[SOLVED] Derivative help

**rawkstar** · October 5th 2009, 12:24 PM

i need to find the derivative of 4/sqrt (x)
Any help?

**e^(i*pi)** · October 5th 2009, 12:28 PM

Originally Posted by rawkstar

i need to find the derivative of 4/sqrt (x)
Any help?

$4x^{-\frac{1}{2}}$

Can be differentiated using the standard method

**rawkstar** · October 5th 2009, 12:33 PM

i'm just beginning my calc class so i dont know what that means
can someone help me find the derivative using the limit of the definition

**Plato** · October 5th 2009, 01:10 PM

Originally Posted by rawkstar

i'm just beginning my calc class so i dont know what that means
can someone help me find the derivative using the limit of the definition

Can you do algebra? Can you simplify the following?
$\frac{{\frac{4}{{\sqrt {x + h} }} - \frac{4}{{\sqrt x }}}}{h}$

**rawkstar** · October 5th 2009, 01:39 PM

Originally Posted by Plato

Can you do algebra? Can you simplify the following?
$\frac{{\frac{4}{{\sqrt {x + h} }} - \frac{4}{{\sqrt x }}}}{h}$

i know how to simplify the numerator
my problem is that i don't know how to simplify the denominator

**Plato** · October 5th 2009, 01:57 PM

Originally Posted by rawkstar

i know how to simplify the numerator
my problem is that i don't know how to simplify the denominator

Did you get $\frac{{\frac{4}{{\sqrt {x + h} }} - \frac{4}{{\sqrt x }}}}{h} = \frac{{4\sqrt x - 4\sqrt {x + h} }}{{h\sqrt x \sqrt {x + h} }}?$

**rawkstar** · October 5th 2009, 02:14 PM

no

**Plato** · October 5th 2009, 02:17 PM

Originally Posted by rawkstar

no

Even so, do you understand how it was done? It is simple algebra.
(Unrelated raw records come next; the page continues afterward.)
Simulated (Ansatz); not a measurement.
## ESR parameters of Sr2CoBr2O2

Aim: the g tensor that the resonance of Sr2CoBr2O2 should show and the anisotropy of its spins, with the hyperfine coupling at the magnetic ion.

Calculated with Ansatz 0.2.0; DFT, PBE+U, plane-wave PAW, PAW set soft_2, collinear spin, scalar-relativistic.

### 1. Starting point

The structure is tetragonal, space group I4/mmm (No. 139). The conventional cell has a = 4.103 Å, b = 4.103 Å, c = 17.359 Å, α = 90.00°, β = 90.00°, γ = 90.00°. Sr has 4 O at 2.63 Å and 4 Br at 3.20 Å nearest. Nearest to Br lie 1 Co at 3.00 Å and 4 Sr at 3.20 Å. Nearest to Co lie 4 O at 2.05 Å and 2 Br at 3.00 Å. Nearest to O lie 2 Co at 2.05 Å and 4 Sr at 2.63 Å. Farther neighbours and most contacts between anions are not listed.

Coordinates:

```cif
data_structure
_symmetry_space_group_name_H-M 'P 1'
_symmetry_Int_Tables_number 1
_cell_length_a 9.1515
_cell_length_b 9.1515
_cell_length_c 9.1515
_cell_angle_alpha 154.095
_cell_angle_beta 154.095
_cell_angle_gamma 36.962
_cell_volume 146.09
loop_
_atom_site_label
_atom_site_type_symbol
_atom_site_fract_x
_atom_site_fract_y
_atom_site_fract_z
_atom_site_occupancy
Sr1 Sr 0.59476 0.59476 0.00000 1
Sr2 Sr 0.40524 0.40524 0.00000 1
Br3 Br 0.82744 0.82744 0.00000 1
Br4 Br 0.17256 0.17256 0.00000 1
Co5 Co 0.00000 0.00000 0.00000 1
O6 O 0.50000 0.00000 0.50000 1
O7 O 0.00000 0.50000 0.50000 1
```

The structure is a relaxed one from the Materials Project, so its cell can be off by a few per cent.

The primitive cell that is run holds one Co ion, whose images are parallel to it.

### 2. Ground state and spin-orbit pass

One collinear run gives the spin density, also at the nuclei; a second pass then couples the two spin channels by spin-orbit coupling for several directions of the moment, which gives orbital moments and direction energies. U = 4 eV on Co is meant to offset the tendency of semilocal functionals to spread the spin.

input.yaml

**rawkstar** · October 5th 2009, 02:43 PM

i'm not sure how you're going about this problem, this is what i'm doing
((4/sqrt(x+h)) - (4/(sqrt(x))) / h then
(4 sqrt (x) - 4sqrt(x +h))/ (h)(x)(x + h) and im not sure where to go from here

i do know simple algebra, i'm not stupid, im just trying to solve this problem the way me teacher is instructing me to

**Plato** · October 5th 2009, 03:14 PM

Originally Posted by rawkstar

i'm not sure how you're going about this problem, this is what i'm doing
((4/sqrt(x+h)) - (4/(sqrt(x))) / h then
(4 sqrt (x) - 4sqrt(x +h))/ (h)(x)(x + h) and im not sure where to go from here
i do know simple algebra, i'm not stupid, im just trying to solve this problem the way me teacher is instructing me to

I have taught calculus courses off and on since 1964.
The concepts of calculus in and of themselves are easy to understand.
So what makes so hard for so many students?
One simple fact: students with poor algebra skills don’t get it.

**rawkstar** · October 5th 2009, 03:33 PM

whatever, i solved it by myself

**Power of One** · October 5th 2009, 03:34 PM

Originally Posted by Plato

Did you get $\frac{{\frac{4}{{\sqrt {x + h} }} - \frac{4}{{\sqrt x }}}}{h} = \frac{{4\sqrt x - 4\sqrt {x + h} }}{{h\sqrt x \sqrt {x + h} }}?$

Wow, I had this same exact problem for homework and I don't know how to do it either!!! xD

Using the definition of a derivative method and not the power of the rule, you would then have to find the limit of the right side expression as it approaches h. If you plug in zero for h, you get 0 in the denominator. So what do you do from there since you can't factor?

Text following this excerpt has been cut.